Donny Dont is thoroughly confused about the distinction between a random variable and its distribution. Help him understand by by providing a simple concrete example of two different random variables $X$ and $Y$ that have the same distribution. Can you think of $X$ and $Y$ for which $\text{P}(X = Y) = 0$? How about a discrete example and a continuous example?

Example 15.2 Suppose that $X$, $Y$, and $Z$ all have the same distribution. Donny Dont says

The pair $(X, Y)$ has the same joint distribution as the pair $(X, Z)$.
$X+Y$ has the same distribution as $X+Z$.
$X+Y$ has the same distribution as $X+X=2X$.

Determine if each of Donny’s statements is correct. If not, explain why not using a simple example.

15.2 Probability mass functions

The probability mass function (pmf) (a.k.a., density (pdf)) of a discrete RV $X$, defined on a probability space with probability measure $\text{P}$, is a function $p_X:\mathbb{R}\mapsto[0,1]$ which specifies each possible value of the RV and the probability that the RV takes that particular value: $p_X(x)=\text{P}(X=x)$ for each possible value of $x$.

Example 15.3

Let $Y$ be the larger of two rolls of a fair four-sided die. Find the probability mass function of $Y$.

Example 15.4 Randomly select a county in the U.S. Let $X$ be the leading digit in the county’s population. For example, if the county’s population is 10,040,000 (Los Angeles County) then $X=1$; if 3,170,000 (Orange County) then $X=3$; if 283,000 (SLO County) then $X=2$; if 30,600 (Lassen County) then $X=3$. The possible values of $X$ are $1, 2, \ldots, 9$. You might think that $X$ is equally likely to be any of its possible values. However, a more appropriate model is to assume that $X$ has pmf

\[ p_X(x) = \begin{cases} \log_{10}(1+\frac{1}{x}), & x = 1, 2, \ldots, 9,\\ 0, & \text{otherwise} \end{cases} \]

This distribution is known as Benford’s law.

Construct a table specifying the distribution of $X$, and the corresponding spinner.
Find $\text{P}(X \ge 3)$

15.3 Poisson distributions

Example 15.5 Let $X$ be the number of home runs hit (in total by both teams) in a randomly selected Major League Baseball game. Technically, there is no fixed upper bound on what $X$ can be, so mathematically it is convenient to consider $0, 1, 2, \ldots$ as the possible values of $X$. Assume that the pmf of $X$ is

\[ p_X(x) = \begin{cases} e^{-2.3} \frac{2.3^x}{x!}, & x = 0, 1, 2, \ldots\\ 0, & \text{otherwise.} \end{cases} \]

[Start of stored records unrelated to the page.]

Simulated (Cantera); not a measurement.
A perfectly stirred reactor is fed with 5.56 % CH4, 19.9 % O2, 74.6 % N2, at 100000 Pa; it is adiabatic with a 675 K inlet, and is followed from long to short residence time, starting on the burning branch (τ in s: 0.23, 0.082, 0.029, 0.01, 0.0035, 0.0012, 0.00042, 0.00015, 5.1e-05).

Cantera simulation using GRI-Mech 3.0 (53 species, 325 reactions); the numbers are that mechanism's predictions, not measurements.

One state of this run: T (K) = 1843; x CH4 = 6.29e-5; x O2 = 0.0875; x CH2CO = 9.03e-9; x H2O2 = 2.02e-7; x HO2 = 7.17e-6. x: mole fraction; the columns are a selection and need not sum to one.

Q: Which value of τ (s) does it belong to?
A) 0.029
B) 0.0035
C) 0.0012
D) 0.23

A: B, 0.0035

This is known as the Poisson(2.3) distribution.

Verify that $p_X$ is a valid pmf.
Compute $\text{P}(X = 3)$, and interpret the value as a long run relative frequency.
Construct a table and spinner corresponding to the distribution of $X$.
Find $\text{P}(X \le 13)$, and interpret the value as a long run relative frequency. (The most home runs ever hit in a baseball game is 13.)
Find and interpret the ratio of $\text{P}(X = 5)$ to $\text{P}(X = 3)$. Does the value $e^{-2.3}$ affect this ratio?
Use simulation to find the long run average value of $X$, and interpret this value.
Use simulation to find the variance and standard deviation of $X$.

A discrete random variable $X$ has a Poisson distribution with parameter $\mu>0$ if its probability mass function $p_X$ satisfies

\[ p_X(x) = \frac{e^{-\mu}\mu^x}{x!}, \quad x=0,1,2,\ldots \]

The function $\mu^x / x!$ defines the shape of the pmf. The constant $e^{-\mu}$ ensures that the probabilities sum to 1.
If $X$ has a Poisson($\mu$) distribution then \[\begin{align*} \text{Long run average value of $X$} & = \mu\\ \text{Variance of $X$} & = \mu\\ \text{SD of $X$} & = \sqrt{\mu} \end{align*}\]

15.4 Binomial distributions

Example 15.6 Capture-recapture sampling is a technique often used to estimate the size of a population. Suppose you want to estimate $N$, the number of monarch butterflies in Pismo Beach. (Assume that $N$ is a fixed but unknown number; the population size doesn’t change over time.) You first capture a sample of $N_1$ butterflies, selected randomly, and tag them and release them. At a later date, you then capture a second sample of $n$ butterflies, selected randomly with replacement. Let $X$ be the number of butterflies in the second sample that have tags (because they were also caught in the first sample). (Assume that the tagging has no effect on behavior, so that selection in the first sample is independent of selection in the second sample.)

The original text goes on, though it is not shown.